Sri Lanka is unlikely to hit its full-year economic growth target of 3-4% following the Easter Sunday bombings, junior finance minister Eran Wickremeratne told Reuters on Tuesday.

A poll of 10 analysts this month predicted growth could slide to 2.5%, which would be the country's lowest since 2001.

Tourism, foreign investment and overall business activity are all expected to fall, the poll found, following the April 21 bombings in which more than 250 people including 42 foreigners were killed. Islamic State claimed responsibility.

Some analysts said they were expecting a contraction in growth in the second quarter.

But Wickremeratne said measures including increased government spending would soften the impact of falling investment and an estimated $1 billion slump in tourism revenue this year.

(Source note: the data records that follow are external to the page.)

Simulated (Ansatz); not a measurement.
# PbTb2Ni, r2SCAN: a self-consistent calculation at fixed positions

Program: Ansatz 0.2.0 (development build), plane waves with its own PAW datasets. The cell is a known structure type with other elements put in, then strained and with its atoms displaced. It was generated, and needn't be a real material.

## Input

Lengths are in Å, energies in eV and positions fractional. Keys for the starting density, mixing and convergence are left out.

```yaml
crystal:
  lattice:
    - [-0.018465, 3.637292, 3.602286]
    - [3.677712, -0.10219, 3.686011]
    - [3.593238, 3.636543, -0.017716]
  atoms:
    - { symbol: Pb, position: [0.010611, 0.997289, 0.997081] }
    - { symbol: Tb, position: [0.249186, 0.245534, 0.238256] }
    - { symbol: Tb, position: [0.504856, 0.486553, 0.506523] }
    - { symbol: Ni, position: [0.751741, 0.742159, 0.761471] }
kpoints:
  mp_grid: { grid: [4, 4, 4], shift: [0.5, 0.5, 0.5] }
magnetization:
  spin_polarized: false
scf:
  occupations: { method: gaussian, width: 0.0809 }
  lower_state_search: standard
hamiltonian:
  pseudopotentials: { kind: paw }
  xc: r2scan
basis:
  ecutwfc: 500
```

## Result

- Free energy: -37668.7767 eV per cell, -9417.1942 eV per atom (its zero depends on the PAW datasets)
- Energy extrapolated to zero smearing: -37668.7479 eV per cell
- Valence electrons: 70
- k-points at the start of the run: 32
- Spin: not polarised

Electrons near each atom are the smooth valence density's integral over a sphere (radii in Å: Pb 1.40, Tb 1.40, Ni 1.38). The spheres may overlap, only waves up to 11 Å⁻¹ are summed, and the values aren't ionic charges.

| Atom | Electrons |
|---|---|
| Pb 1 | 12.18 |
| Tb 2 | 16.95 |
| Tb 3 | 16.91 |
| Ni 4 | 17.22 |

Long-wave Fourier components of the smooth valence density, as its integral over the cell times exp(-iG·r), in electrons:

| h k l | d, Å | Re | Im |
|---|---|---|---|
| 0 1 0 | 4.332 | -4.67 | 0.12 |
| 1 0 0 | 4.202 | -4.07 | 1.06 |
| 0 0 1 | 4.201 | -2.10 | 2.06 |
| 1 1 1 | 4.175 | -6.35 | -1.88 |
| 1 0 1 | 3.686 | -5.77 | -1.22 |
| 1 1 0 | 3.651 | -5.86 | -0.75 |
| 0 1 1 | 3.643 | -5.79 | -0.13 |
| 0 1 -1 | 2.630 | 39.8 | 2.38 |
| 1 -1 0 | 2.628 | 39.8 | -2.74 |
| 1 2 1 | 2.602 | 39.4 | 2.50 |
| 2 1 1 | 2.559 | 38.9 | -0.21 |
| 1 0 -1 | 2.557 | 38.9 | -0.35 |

Last year the island earned $4.38 billion from tourism. Arrivals tumbled 7.5 per cent in April from a year ago.

"The early indication of the central bank says that it won’t be negative growth (in Q2)," Wickremeratne told Reuters in a phone interview on Tuesday.

"Obviously I don’t think we can achieve the (full-year) 3-4% range. But I will wait for the central bank’s latest estimates."

Wickremeratne said the central bank reducing commercial banks' Statutory Reserve Ratio in February, the government putting more money into construction, and a state-funded loan programme to boost economic activities in rural areas would all help to support growth.

"It is not typical private sector-led growth. But there will be growth because we are spending that money on the ground," he said.

Growth slowed to a 17-year low of 3.2% in 2018, as a weeks-long political crisis and past policy tightening sapped business confidence and cooled investment.

The central bank had already said before last month's attacks that interest rates could be reduced.